Rabbi Dorff replies: "I clearly know and stated several times over that the Torah and Rabbis were opposed to homosexuality. I even stated openly that most within my own Conservative movement do not agree with me on this issue. Prof. Novak may surely disagree with my arguments, but that is very different from suggesting that I have deliberately tried to mislead people—a charge that is both untrue and defamatory."
Professor Novak replies: "It is understandable why Elliot Dorff didn’t like my review of his book. No author likes sharp criticism. However, I stand by everything I said. His stand on homosexuality, even if only a small portion of his book, is the exception that proves the rule. By so cavalierly dismissing as unjust the traditional Jewish ban on homosexual acts—a ban undisputed throughout the whole history of Jewish law—he shows that this whole tradition is not normative for him, but only the source of selective guidance or misguidance. This is Reform Judaism, which Reform Jews at least admit is not a continuation of Normative Judaism. If Professor Dorff had only admitted that he is not really a halakhic (that is, traditionally normative) Jewish thinker, I would have reviewed his book very differently, differing with its view of Judaism to be sure, but not on grounds of inner inconsistency."

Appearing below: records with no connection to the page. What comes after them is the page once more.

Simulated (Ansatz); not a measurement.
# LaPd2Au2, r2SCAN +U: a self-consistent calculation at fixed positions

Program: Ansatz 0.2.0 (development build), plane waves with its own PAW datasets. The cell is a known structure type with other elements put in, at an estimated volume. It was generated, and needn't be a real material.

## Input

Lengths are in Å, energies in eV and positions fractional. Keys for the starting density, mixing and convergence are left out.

Blessed be G-d who hath created us for His glory and separated us from those who err... May He open our heart unto His doctrine...
Therefore we hope upon thee, L-rd our G-d, that the abominations of Reform and Conservative Judaism may be banished from the earth and that the vain idols of Christianity and Islam may be destroyed and that all sinners will turn to You and acknowledge that we Jews have been right all along. Amen.